At the core of the HYDROBIONETS system, which curries out those operations, is an efficient data management and processing module. This module comprises of distinct collaborating computational nodes, which monitor and control several physical entities and dynamic phenomena. The sensor data and metadata, which are produced in streams by the sensors, can be either processed in real time or stored for further exploitation. Those data can be raw (as produced by the sensors) or aggregated, which are produced based on calculations at the node level. To accommodate the requirements of our industrial paradigm we focus on the design and development of a set of tools to deal with high-level analysis of the collected data. These tools will work on the available data, use a set of policies that would govern the “normal” operation of the sensors and the data values they report and employ in a coherent manner an appropriate statistical analysis in order to: (i) account for the underlying uncertainty of the recorded data, (ii) detect extreme events (e.g., presence of highly contaminant substances) and provide specific alerts depending on the level of severity of the event, and (iii) guarantee the validity of the detected extreme events by computing and observing pairs of distinct sensors which are highly correlated.

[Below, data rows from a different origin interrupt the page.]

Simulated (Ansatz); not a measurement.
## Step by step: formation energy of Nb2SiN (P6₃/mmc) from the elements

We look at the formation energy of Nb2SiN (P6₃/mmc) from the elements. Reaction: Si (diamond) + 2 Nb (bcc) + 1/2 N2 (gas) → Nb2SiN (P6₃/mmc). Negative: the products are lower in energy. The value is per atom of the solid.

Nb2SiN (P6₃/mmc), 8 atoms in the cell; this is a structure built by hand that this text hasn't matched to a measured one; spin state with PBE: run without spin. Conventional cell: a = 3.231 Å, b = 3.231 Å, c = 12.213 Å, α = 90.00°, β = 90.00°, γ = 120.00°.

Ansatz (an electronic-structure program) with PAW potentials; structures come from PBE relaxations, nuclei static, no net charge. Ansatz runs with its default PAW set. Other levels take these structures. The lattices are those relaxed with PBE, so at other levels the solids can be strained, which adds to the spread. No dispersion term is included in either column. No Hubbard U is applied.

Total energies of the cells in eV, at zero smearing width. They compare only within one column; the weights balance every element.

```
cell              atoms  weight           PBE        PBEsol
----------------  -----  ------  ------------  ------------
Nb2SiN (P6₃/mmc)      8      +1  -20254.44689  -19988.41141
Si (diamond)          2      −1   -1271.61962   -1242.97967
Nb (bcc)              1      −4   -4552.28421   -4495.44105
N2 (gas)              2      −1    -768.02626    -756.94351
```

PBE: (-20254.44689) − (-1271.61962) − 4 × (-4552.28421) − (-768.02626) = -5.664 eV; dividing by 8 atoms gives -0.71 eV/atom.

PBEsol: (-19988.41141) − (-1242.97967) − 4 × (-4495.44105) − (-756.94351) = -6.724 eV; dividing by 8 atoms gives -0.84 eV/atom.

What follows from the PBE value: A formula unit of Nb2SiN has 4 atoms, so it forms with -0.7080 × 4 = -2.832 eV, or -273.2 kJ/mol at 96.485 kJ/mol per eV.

Concerning the first issue, we are motivated by the fact that typical WSN nodes deployed for monitoring industrial infrastructures do not handle any quality aspect of physical device data. Instead, they interface with a high-level representation and reconstruction of the sensed physical world. As a result, data processing has to additionally cope with the inherent data uncertainty, where stream data may be incomplete, imprecise or even misleading, thus hindering an accurate and reliable decision making.
Uncertainty-aware data management (Aggarwal, 2009) presents numerous challenges in terms of collecting, modeling, representing, querying, indexing and mining the data. Given that uncertainty has been recently recognized as an additional source of valuable information for data analysis which should be preserved, in contrast to existing data management systems, our approach incorporates an appropriate submodule to handle the inherent data uncertainty. More specifically, a spreadsheet-based approach is employed to identify, quantify, and combine the underlying uncertainty from the most dominant potential sources of uncertainty.